Tori Amos interpretates men's compositions only on her sixth album - with an incredible result.

Just one year after the birth of her first daugther Nathashya Lorien and two years after the release of To Venus And Back the pianist and singer who lives with her husband Mark Hawley in Cornwall brings out a new album at the end of September. You cannot call that a proper "time out". "Of course all that was exhausting", Amos admits. "But that isn't much different for other working mothers, is it? Once I have a project there is no way back. It sucks me in. One part of my life will probably always look like that."

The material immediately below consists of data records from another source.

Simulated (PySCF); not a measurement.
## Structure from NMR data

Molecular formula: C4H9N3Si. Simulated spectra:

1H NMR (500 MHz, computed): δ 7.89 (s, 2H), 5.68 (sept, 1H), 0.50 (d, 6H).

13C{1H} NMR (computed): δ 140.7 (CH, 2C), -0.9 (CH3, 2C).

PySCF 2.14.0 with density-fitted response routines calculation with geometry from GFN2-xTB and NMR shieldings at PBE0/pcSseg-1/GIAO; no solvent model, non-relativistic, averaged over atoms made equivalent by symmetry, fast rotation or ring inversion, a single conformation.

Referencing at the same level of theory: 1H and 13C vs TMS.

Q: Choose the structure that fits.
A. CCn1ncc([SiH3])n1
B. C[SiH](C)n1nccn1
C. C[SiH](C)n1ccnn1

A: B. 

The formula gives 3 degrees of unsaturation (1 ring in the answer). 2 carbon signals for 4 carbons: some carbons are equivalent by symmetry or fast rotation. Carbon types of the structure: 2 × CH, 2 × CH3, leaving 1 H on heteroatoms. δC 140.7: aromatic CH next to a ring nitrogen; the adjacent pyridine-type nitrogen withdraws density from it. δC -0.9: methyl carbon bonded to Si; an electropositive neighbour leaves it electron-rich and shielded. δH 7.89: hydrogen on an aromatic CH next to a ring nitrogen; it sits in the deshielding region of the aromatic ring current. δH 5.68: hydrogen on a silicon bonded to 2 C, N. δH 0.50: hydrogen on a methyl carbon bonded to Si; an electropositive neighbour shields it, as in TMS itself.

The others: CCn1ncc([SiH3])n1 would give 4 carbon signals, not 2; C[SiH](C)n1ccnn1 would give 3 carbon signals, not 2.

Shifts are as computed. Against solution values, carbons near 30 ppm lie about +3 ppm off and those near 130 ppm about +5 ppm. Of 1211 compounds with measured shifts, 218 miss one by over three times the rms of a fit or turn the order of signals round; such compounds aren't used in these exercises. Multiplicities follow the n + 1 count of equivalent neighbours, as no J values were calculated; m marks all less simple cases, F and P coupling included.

The special thing about the self-produced "Strange Little Girls" album, also recorded in the Martian Engineering studio with Matt Chamberlain (drums), King Crimson legend Adrian Belew (guitar) as well as Beck's bassist Justin Meldal-Johnsen is: the twelve titles are all covers, and very different each. There is Tom Wait's beautiful sad song "Time" next to Neil Young's classic "Heart of Gold", Eminem's horror scenario "Bonnie & Clyde", close to Slayer. But apart from that everything just sounds like the woman with the faible for the mystical world of the faeries. The first single is "Strange Little Girl" a rather unknown song by The Stranglers, a song that didn't even make it to a regular studio album.. The choice, the red-haired singer says, wasn't musical, it was all about the lyrics: "I went to some male friends and tried to find out which songs changed their lives. Often I was fascinated by the brutality - for example like in "Enjoy the Silence" by Depeche Mode - but sometimes also by the depth of mercy, the beauty." The whole album is about the way men see women and how they say it in their songs.

"Most of the time women understand the complete opposite of what men say" Amos goes on. "Language is not static. You can always interpret. The view changes, depends on which side you are standing. Words can hurt, even when they are not supposed to." To show this Amos changes the sides and tells the stories from the views of different women - accompanied by pictures of Thomas Schenk. The sometimes dark result is able to shock, thanks to their reduction to the minimum, Amos' voice is coming through clearly and private, right in the center of all things. A session on the difference of sexes has never been so promising!